The Nissan Sway Concept Debuts in Geneva - Why America Needs One
When the Nissan Sway unveiled at Geneva yesterday, it was met with enthusiasm from the European audience it was designed for. This little compact car is great to look at, showcases some future design trends Nissan will be taking, and was meant as a gauge to see how well-received a compact like this might be. As a European hatchback, it's a great-looking car with design elements that emphasize its sporty appeal and enhance interior space.
Now we'd like to see this little car come to the United States.
By and large, very small cars are not generally hot sellers here, but there are a few that really stand out. The Nissan Versa, for example, sells in huge numbers. As does its competitor the Honda Fit and as do some other "micro" cars like the MINI. The key element seems to be versatility, curb appeal, and price tag. If a manufacturer can hold a very low price and still have a lot of curb appeal and versatility, the car will do well in the subcompact segment. We think that the Nissan Sway, if it has a sub-$20,000 price point, would also do well here.
The Sway is designed with a floating roof accentuated by the kicked-out C-pillar at the rear. Character lines run up the hood and across the fenders and body work from the "boomerang" headlamps. The most eye-catching of those lines begins at the front grille and curves on either side over the hood and fender before swooping down to accentuate that fender and carry along the door to the rear quarter. The photo above captures this very well. An interesting design point here is the reverse-C pillar shape at the rear, which allows the center pillars (B-pillars) to be thinner, giving the floating roof look and a more airy appeal from the interior. A similar look can be seen on the 2015 Nissan Murano.

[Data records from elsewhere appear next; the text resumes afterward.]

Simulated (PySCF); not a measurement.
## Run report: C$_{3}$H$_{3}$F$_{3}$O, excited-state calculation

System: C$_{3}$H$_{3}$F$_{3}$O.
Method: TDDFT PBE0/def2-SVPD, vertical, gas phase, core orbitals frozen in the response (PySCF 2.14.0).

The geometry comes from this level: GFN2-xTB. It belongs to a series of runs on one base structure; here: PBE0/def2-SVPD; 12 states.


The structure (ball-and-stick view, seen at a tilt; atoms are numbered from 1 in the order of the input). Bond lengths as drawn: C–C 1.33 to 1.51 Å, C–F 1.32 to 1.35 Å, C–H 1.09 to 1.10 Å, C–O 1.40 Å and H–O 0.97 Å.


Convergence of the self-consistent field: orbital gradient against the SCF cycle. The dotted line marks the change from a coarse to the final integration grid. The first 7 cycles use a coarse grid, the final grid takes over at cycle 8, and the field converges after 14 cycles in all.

The interior is made to maximize space. The wing-shaped dashboard from the IDx concepts is seen here again, indicating that this will be Nissan's future look. Much of the interior in the Nissan Sway is aimed towards simplicity and function, with a trapezoidal tablet dominating the center console. Removing clutter from the interior, says Nissan, gives a lot more space both physically and perceptually.
All in all, we think the Nissan Sway could have a place in the U.S. This beautiful little car would fit nicely in Nissan's lineup, adding a new segment offering below the Note in terms of size, but with a more stylistic appeal that would allow a slightly larger price point.